SQL Undefined and Null Semantics in Search Filters

SQL-style null semantics can confuse search filters because search systems do not always treat missing fields, explicit nulls, empty strings, empty arrays, and undefined application values the same way a relational database treats NULL.

For RAG, semantic search, and document retrieval, this matters because filters decide which records enter the retrieval set. If null and undefined behavior is unclear, the search system may silently exclude relevant documents or include documents that should not match.

Short Answer

SQL NULL means the value is unknown or absent, and SQL comparisons with NULL use three-valued logic: true, false, and unknown.

Search filters often use a simpler model. A field may be present, missing, null, empty, or unindexed. Some search systems merge missing and null into one null state. Others distinguish them. Some treat empty strings or empty arrays as null-like values.

The safest rule is to define null semantics at ingestion time, index the states you plan to filter on, and avoid assuming that field != value automatically includes null or missing records.

SQL NULL Is Not a Normal Value

In SQL, NULL is not equal to anything, including another NULL.

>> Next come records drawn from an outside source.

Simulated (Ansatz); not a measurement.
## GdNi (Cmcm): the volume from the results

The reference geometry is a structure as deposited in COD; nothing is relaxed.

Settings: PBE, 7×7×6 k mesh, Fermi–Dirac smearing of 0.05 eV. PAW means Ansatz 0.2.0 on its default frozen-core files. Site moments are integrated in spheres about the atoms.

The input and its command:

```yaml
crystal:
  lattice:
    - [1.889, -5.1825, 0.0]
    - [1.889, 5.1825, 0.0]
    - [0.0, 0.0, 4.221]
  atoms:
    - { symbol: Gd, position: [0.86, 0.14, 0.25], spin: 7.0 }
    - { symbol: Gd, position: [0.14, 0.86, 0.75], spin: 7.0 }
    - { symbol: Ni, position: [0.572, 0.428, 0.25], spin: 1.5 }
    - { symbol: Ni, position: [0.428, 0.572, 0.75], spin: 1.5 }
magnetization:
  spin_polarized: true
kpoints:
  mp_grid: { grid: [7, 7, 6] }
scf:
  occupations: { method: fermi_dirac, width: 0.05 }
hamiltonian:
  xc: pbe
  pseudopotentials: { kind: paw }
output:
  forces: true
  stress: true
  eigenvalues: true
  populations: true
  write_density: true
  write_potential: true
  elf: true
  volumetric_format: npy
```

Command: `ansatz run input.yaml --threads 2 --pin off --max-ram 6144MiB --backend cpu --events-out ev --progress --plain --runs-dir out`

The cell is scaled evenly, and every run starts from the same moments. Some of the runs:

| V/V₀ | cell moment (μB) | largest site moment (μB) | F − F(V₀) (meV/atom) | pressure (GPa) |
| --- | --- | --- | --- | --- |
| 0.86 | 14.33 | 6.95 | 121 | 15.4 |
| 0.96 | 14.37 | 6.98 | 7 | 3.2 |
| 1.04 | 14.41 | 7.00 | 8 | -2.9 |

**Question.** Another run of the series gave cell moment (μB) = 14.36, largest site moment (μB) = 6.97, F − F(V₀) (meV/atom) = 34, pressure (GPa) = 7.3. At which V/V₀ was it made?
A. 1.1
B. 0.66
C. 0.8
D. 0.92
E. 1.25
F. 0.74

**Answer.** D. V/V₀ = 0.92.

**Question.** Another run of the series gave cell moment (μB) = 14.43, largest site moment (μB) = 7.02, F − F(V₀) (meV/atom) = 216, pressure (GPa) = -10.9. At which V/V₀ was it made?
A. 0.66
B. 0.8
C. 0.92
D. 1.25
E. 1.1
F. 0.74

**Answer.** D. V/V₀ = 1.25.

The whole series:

This is why SQL uses special predicates:

WHERE department IS NULL
WHERE department IS NOT NULL

A condition such as this does not behave like many beginners expect:

WHERE department != 'sales'

Rows where department is NULL do not simply pass the filter. The comparison evaluates to unknown, not true.

Three-Valued Logic Explained

SQL filters evaluate expressions as true, false, or unknown.

Only true rows are returned. False rows are excluded. Unknown rows are also excluded unless the query explicitly asks for them with IS NULL or a similar condition.

This is useful in relational systems, but it can surprise teams when they move metadata filtering into document search or vector search.

Search Filters Often Use Different Semantics

Search systems are usually built around indexes. If a field is missing, there may be no posting list entry for that field. If a field is null, the system may need a separate null-state index to find it efficiently.

That means null filtering is not only a logic question. It is also an indexing question.

A search system may need to know ahead of time whether it should track null states, property length, timestamps, or other filterable metadata.

Undefined Is Usually an Application Concept

SQL has NULL, but it does not have JavaScript-style undefined.

In application code, undefined often means a field was not sent at all. By the time the object reaches a database or search index, that may become a missing property, a null value, or no indexed value.

Those are not always equivalent.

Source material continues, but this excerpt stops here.